'How to Kill Your Neighbor's Dog'

"How to Kill Your Neighbor's Dog" is a dreary title for an even drearier picture, which stars Kenneth Branagh as a British expatriate who has settled in Los Angeles to become its "most successful playwright." Branagh's Peter McGowen is apparently in the tradition of the Angry Young Men of the '60s who transformed the English theater--"apparently" because his current project, in rehearsal but deep in rewrites, seems merely vague and mediocre.

In any event, McGowen is not so young anymore but plenty cranky, especially since his last three plays have bombed. He is unbelievably fortunate in having for the past 10 years a beautiful and sublimely imperturbable wife, Melanie (Robin Wright Penn), who is as eager to have a child as he is not. Her wishes, at least for the moment, are beside the point, because McGowen is in the throes of his first experience with impotence. He's not at all thrilled that Melanie has been so welcoming to some new neighbors, Trina (Lucinda Jenney), freshly separated from her husband, and her little daughter, Amy (Suzi Hofrichter). When his theatrical colleagues point out that he has no idea of how children talk, he abruptly starts to pay attention to Amy, which, we're given to understand, improves the play-in-progress and most definitely improves McGowen's spirits in spite of himself. He actually starts pitching in, fixing up the derelict playhouse in his backyard for Amy.

In the meantime, a homeless man (Jared Harris) has started hanging around the neighborhood passing himself off as McGowen, an awkward and artificial contrivance that allows yet further opportunity for McGowen, when he finally meets his doppelganger, to sound off at length. (Harris' phony McGowen also becomes the source of the film's title.)
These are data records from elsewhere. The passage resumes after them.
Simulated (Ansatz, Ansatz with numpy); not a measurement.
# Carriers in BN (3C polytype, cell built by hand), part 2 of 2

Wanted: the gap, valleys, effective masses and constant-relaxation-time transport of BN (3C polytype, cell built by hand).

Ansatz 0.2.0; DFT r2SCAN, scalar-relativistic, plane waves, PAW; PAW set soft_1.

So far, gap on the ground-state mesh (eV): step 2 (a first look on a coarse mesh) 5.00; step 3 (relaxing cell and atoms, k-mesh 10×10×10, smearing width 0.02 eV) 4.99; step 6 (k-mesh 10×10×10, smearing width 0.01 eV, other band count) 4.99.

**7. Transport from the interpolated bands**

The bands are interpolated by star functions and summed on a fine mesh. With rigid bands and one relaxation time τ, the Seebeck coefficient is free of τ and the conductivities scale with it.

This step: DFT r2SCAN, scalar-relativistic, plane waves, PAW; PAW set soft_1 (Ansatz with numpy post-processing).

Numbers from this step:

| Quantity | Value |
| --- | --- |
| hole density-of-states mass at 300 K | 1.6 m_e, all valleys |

Writer-director Michael Kalesniko hasn't a clue about how to make all of this come alive on the screen until the film shifts gears from the caustic to the sentimental, when we receive the surprising news that Amy suffers from cerebral palsy--it has to be the mildest case on record--and her mother abruptly reveals herself to be an excessively overly protective parent who's been harboring a great deal of anger at Peter and Melanie for inspiring her daughter to attempt to sing and dance and in general spread her wings. This allows for some mild heart-tugging, which is a very slight improvement on the emotional vacuum that precedes it.

If Jenney's role sounds thankless, how about Lynn Redgrave having to find humor in senility as Melanie's mother? Or David Krumholtz as the flamboyantly gay director of McGowen's play who likes to cheer up his actors (Johnathon Schaech, Kaitlin Hopkins) and producer (Peter Riegert) with his renditions of the vintage Petula Clark hits "Downtown" and "Don't Sleep in the Subway"? These stalwart supporting players deserve special sympathy.

Occasionally, McGowen's contrary behavior has its points and is even amusing, but that is far from enough to make this movie work. Not helping matters is that "How to Kill Your Neighbor's Dog" has been shot in Vancouver, Canada, in the blandest, most generic of settings without a single palm tree in view. (The film was actually shot in 1999 but not shown until last year.) It leaves one to wonder what Robert Redford saw in this project to inspire him to sign on as its key executive producer.

MPAA rating: R, for language. Times guidelines. Along with the four-letter words, the film is also unsuitable for impressionable small children because it shows a dog dead from a gunshot wound.

'How to Kill Your Neighbor's Dog'

Kenneth Branagh...Peter McGowen

Robin Wright Penn...Melanie McGowen

Suzi Hofrichter...Amy Walsh

Lynn Redgrave...Edna

Lucinda Jenney...Trina Walsh

An Artistic License Films release of a Millennium Films presentation in association with Cinerenta of a South Fork Pictures production in association with Lonsdale Productions. Writer-director Michael Kalesniko. Producers Michael Nozik, Nancy M. Ruff, Brad Westin. Executive producer Robert Redford. Co-executive producers Willi Baer, Avi Lerner, Danny Dimbert, Trevor Short, John Thompson. Cinematographer Hubert Taczanowski. Editor Pamela Martin. Music David Robbins. Costumes Mary Claire Hannan. Production designer Stephen Lineweaver. Art director Doug Byggdin. Set decorator Mary-Lou Storey.

Playing at the Music Hall, 9036 Wilshire Blvd., Beverly Hills, (310) 274-6869; the Playhouse 7, 673 E. Colorado Blvd., Pasadena, (626) 844-6500; the Fallbrook 7, 6731 Fallbrook Ave., West Hills, (818) 340-8710.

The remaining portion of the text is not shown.